I absolutely agree that the Kennedy family was nouveau riche. All I took issue with was the implication that JFK somehow reached his position in society based on merit. I’m a fan of the Kennedy family, but even I can acknowledge that JFK was helped immensely by his family’s fortune and stature. Being nouveau riche doesn’t mean that your family doesn’t have political connections.
On a side note, isn’t it interesting how in today’s culture the Kennedy family is viewed as being old money? They say that it generally takes three generations for new money to turn into old money. I guess their modern perception proves that.
I am so tired of the pimping of the Kennedy myth – especially by people like Chris Matthews who feeds on the family’s carcass with a near succubistic glee
The Kennedy’s were the biggest lot of scoundrels to ever enter American public life.
The family’s fortune was built on organized crime and it’s ranks are / were filled with adulterers, drunks, murderers and rapists
The myth endures because of a few images of boys in oxford cloth shirts and khakis
Love them or hate them, when people discuss preppy fashion the Kennedys will invariably be brought up as examples, perhaps even THE example. The fact that they were Irish Catholic and nouveau riche is irrelevant; I think it’s safe to say that in the public mind, that’s who most epitomizes the WASP look and the lifestyle.
I don’t think they were any bigger scoundrels than, say, the Bushes — but then again, I’m of the belief that such families, whatever their politics, don’t become that powerful without having a few skeletons in the closet, regardless of how well-dressed those skeletons might be.

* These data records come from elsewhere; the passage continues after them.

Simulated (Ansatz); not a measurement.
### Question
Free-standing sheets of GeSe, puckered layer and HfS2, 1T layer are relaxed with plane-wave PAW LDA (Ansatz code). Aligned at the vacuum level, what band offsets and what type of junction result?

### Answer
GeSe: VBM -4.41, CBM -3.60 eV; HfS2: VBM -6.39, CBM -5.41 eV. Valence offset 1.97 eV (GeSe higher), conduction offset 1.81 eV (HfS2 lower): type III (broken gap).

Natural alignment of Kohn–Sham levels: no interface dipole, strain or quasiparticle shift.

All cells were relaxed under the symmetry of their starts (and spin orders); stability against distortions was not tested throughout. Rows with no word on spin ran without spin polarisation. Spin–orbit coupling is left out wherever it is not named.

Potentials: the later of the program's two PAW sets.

Well said Astrild, well said.
Valid points, all, but it’s hard not to view the Kennedy family against the backdrop of the Boston Brahmins. We are, after all, talking about the home of the bean and the cod, where the Lowells speak only to Cabots, and the Cabots speak only to God. I’m thinking of names that go back to Colonial New England, like Adams, Emerson, Winthrop, Peabody, Putnam, Quincy, Thorndike, and Gardner. JFK was the great-grandson of an Irish potato farmer.
While I was taken by how eloquently and elegantly this post was written, I too disagree that the end is near for conservative, classically dressed men and woman.
While college students may consider “dressed up” a collared shirt and khaki’s there are still pockets of traditionally/well dressed individuals, usually centered around private schools and clubs that have dress codes. Those dress codes permeate a sense of what is proper and appropriate. As such this style will live on.
I plugged this essay into the I Write Like website and it says I write like HP Lovecraft.
Was hoping for Evelyn Waugh or Walter Pater.
Christian, I entered an excerpt from The Great Gatsby into that website and was told I write like HP Lovecraft too. I’ve learned not to trust it.
I entered my comments re the Kennedy’s and it told my I write like Kurt Vonnegut
If it had said Charles Bukowski on a an extremely bad day I might have believed it
There has never been a family of men who treated women worse than the Kennedys. Except for JFK they were all terrible dressers.
Wow, I was eleven years old when the pictures for that book were taken. I grew up in Princeton, my father went there, and I regarded the campus as my own personal back yard on weekends, much to the annoyance, probably, of the young men there (I do remember my friends and I being pelted with water bombs from upper story dorm windows).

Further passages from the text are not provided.